Corporations have come a
long ways from the days when companies such as the British East India Company
were creatures of the sovereign, with the mission of spreading empire to faraway
places. Monarchs gave corporations their
marching orders, and knew they would be followed. The East India Company had its own army to
speed it along, and succeeded in adding Empress of India to Victoria’s long
list of titles. She had wanted that
desperately because her cousin was already an emperor and got to march
in first on state occasions. Actual
profits going to anyone were only a secondary concern.
Corporations had
started off the same way elsewhere, as arms, sometimes militant, of the
nation. But along the way corporations
had begun to be licensed by the monarch indefinitely, with no requirement for
renewal. They were immortals! They soon
made their own declarations of independence and dedicated themselves to the
pursuit of profits as happiness. That
independence required the evolution of a different kind of social contract;
corporations, no longer creatures of the sovereign but not themselves
sovereign, still needed the consent of society to function, and that was
provided through regulation. Our policy
model for that regulation assumed the mutual interest of the corporation and
American society in profit making. Hence the famous declaration that was taken
to mean, “What’s good for General Motors is good for America.” (That’s not what was actually said, but what
society in general read into it.) Howard
Meyerson, in the Washington Post this past week, pointed out that the classic
American corporate model established was in fact the stakeholder version of
capitalism. In it, profitable business
includes value to the shareholders, the employees and to the public. Companies such as Ford Motor Company are shining examples
of that model. That model still works in other countries. A battle royal is currently raging in Tennessee, where Volkswagen seeks to apply it to its new operations there by being friendly to unions in the German style that has made them leaders in adapting to a 21st century high-tech world. They face stiff opposition in Tennessee, where the Senate president declares such friendliness to be "Un-American." But our social contract with
corporations is based on that model, and it is the premise of our corporate
regulation policy. But it was a
different kind of profits than we see today.
We have gone astray.
Beginning in the 1970s,
an altered ideological stance emerged for corporations. Libertarian ideologues headed by Milt
Friedman argued that the focus of profit making was on shareholder profit as
the measure of all things, and that the corporation had no obligation other
than to shareholders. The idea was
happily accepted by corporations; it gave them freedom for the kind of global
maneuvering we see today. Now, not only
the concerns of the sovereign could be ignored, but the concerns of the people
as well. But acceptance of shareholder
capitalism was a major, unrecognized alteration of the social contract. Corporations no longer needed to include
employees in profits, or to spread the benefits of their profits to the
communities around them. Even price
gouging and tax evasion become acceptable corporate goals under such
ideology. But the social assumptions
underlying corporate regulation had not correspondingly changed.
The consequences have
been devastating. That change in
corporate ideology coincides, as Robert Reich has pointed out with the
flattening of the wage curve which has resulted in worker earnings remaining
flat for the past 35 years while all productivity gains accrued to the top
twenty percent, aka the shareholders.
And a consequence of that has been the economic stagnation resulting,
again as Reich has pointed out, from lower demand as the public becomes less
and less able to afford corporate products.

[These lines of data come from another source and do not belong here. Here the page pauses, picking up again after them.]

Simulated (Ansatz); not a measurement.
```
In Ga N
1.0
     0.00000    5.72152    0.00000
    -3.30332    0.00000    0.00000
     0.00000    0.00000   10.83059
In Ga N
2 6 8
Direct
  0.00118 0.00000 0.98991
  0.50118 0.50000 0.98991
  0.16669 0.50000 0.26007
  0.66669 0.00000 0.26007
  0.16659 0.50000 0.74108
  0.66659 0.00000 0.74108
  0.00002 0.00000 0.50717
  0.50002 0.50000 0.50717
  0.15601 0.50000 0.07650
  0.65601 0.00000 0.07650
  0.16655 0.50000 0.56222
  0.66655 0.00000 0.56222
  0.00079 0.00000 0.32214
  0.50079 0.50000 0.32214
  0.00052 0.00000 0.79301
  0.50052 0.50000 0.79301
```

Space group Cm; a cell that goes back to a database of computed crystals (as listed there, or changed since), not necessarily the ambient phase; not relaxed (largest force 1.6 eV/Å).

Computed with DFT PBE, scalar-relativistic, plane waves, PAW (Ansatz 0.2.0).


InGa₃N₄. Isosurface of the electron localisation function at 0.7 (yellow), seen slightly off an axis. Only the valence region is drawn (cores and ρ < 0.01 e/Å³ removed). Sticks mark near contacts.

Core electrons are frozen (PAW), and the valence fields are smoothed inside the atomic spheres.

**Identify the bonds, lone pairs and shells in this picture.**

Regulatory policy that assumes the friendliness, loyalty and community
spirit of corporations that have no intent of behaving that way has no chance
of success. We have placed ourselves in economic
chains and leg-irons through our own efforts.
We need fundamental
restructuring of our corporate regulation policy. We can no longer assume the corporation as a
friendly giant out to help us and our communities along with helping themselves. No tax breaks should be provided without
“poison pills” of very large payments to assure the corporation adheres to its
promises and stays around to do so.
Breaks should be provided only with commitments to pay fair wages and
benefit the community. Corporate raids
on natural resources like water supplies through things like fracking should be
assumed contrary to the public interest unless strongly proved otherwise. And the burden of proof should be entirely on
the corporation. Corporations have lost
the right to public trust, with its consequences for tax breaks and easy
regulation. They must work to regain it.